More than Money

More than Money

Today’s post is about how having a crowdfunding project, such as Serengeti Live from R2 of #SciFund, can lead to opportunities larger than you may have ever imagined. If it inspired you, check out the current effort to Save Snapshot Serengeti and kick a few bucks to this #SciFund alum that is doing amazing science!

Money is one thing. And it is the focus of any crowdfunding campaign. But what is not well appreciated is how the openness that goes hand-in-hand with a crowdfunding campaign can have wonderful and unexpected non-monetary consequences.

My collaborator, Ali Swanson, participated in the first #SciFund Challenge back in the fall of 2011. Her research focuses on understanding how lions, hyenas, leopards, and cheetahs manage to coexist in the Serengeti, where dietary needs overlap and adults will readily kill the young of other species. In order to better understand these predators’ dynamics, she took a novel approach: she set up a large camera-trap grid over 1,000 square kilometers of central Serengeti.

Despite the minor setbacks of having hyenas occasionally crush the cameras, elephants use them for pitching practice, and baboons turning them off, she was quite successful in getting images from the camera trap network. Many images. In fact, she was so successful that she began to drown in images, as each one needed to be looked at individually to determine what species it contained.

She started recruiting undergrads and then Minnesota Zoo supporters to help her. She built a website called Serengeti Live to enable fast data entry. And then she took the #SciFund Challenge and launched a campaign to raise $14,000 to get dedicated internet connectivity from the Serengeti. While she didn’t reach her goal, one short email received during the campaign would turn out to have major consequences for the camera trap project.

Jonathan Brier, then a master’s student specializing in social computing, had discovered Ali’s campaign. He emailed her out of the blue, curious about the project’s data processing scheme, and offered a suggestion. He wrote:

“Are you were familiar with Zooniverse and their efforts for tagging photos of space to identify objects? They have an interesting platform that is growing for the purpose of harnessing interested parties to participate in needed solutions.”

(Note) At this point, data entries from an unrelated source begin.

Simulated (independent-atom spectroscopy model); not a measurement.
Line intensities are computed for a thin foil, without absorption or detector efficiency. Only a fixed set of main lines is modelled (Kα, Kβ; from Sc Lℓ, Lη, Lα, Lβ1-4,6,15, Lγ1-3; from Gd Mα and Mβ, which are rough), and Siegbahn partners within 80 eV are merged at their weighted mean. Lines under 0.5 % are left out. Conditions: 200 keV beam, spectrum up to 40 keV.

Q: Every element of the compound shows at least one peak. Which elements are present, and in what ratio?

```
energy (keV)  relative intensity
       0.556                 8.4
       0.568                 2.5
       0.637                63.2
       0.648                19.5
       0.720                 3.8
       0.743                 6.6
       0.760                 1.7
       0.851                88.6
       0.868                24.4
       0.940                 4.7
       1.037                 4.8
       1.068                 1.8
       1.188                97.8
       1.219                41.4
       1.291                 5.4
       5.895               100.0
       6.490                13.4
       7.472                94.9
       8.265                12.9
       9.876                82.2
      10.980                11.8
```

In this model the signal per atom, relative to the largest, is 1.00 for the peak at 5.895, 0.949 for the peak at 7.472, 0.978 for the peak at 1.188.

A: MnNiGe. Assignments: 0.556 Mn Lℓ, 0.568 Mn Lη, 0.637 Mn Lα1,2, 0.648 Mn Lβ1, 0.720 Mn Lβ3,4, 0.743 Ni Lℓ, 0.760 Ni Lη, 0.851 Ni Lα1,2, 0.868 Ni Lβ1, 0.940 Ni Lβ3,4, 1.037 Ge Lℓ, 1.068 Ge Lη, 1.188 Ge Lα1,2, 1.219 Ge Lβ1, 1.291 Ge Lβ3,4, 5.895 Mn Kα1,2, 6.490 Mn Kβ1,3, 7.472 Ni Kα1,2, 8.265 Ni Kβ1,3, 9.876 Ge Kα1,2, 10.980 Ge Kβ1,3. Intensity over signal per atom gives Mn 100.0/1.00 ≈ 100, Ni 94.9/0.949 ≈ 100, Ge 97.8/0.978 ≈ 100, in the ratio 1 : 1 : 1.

As it turned out, that was around the time I joined the project and we were trying to figure out how to scale up the image identification task. At a million photos per year, even with undergrads and zoo supporters, the pictures were coming in faster than they were being identified. We had never heard of the Zooniverse, which had dealt primarily with astrophysics projects, but we looked into it. And we liked what we saw.

By the spring of 2012, we had formed a collaboration with the Zooniverse, and this past December, we launched Snapshot Serengeti, which invites anyone with an internet connection to help us identify African animals.

The project has been amazingly successful. Within ten days of launch, over 15,000 volunteers had identified a year and a half’s worth of images. It took them three weeks to finish off the next six months. The site was then on hiatus from February to June because we had no more images to look at! Now we have got another year’s worth of images online and available to identify and our thousands of volunteers are chugging through them. All this work – months and months of person-hours – thanks to a single, generous email made possible by the #SciFund Challenge.

Now we have come full circle. With volunteers focused on animal identification, we can focus on the science. And the fundraising. No one needs to point out that the funding climate is tough right now; our most recent NSF pre-proposal was rejected. And so we are taking a multi-pronged approach to keeping the camera traps running. One of those prongs is a crowdfunding campaign that we have recently launched called Save Snapshot Serengeti.

We have taken the wisdom of the #SciFund Challenges to heart and have made the campaign into a bit of an experiment. With over fifteen thousand participants and several hundred motivated enthusiasts, can we raise more than the typical few thousand dollars? We hope so. Our goal is $33,000, and we are already a quarter of the way there.

You can help. And we have some fun thank you perks if you do: ever wanted to have a photo of yourself with a lion? Check us out at Save Snapshot Serengeti. And please pass the link (http://www.igg.me/at/serengeti) around to your family and friends, even if you think they might not contribute. Who knows what might happen this time.

Margaret Kosmala is a Ph.D. student at the University of Minnesota, studying the effects of global change on ecological communities. She tweets (infrequently) at @margaretkosmala and blogs weekly about Snapshot Serengeti. She may even start her own blog once her pesky dissertation is out of the way, sometime this fall. She and Ali will both be at the Ecological Society of America meeting next week and would love to chat.

2 comments on “More than MoneyAdd yours →

Comments are closed. You can not add new comments.

  1. Update: the answer is YES! We made our $33,000 goal with 28 hours to spare.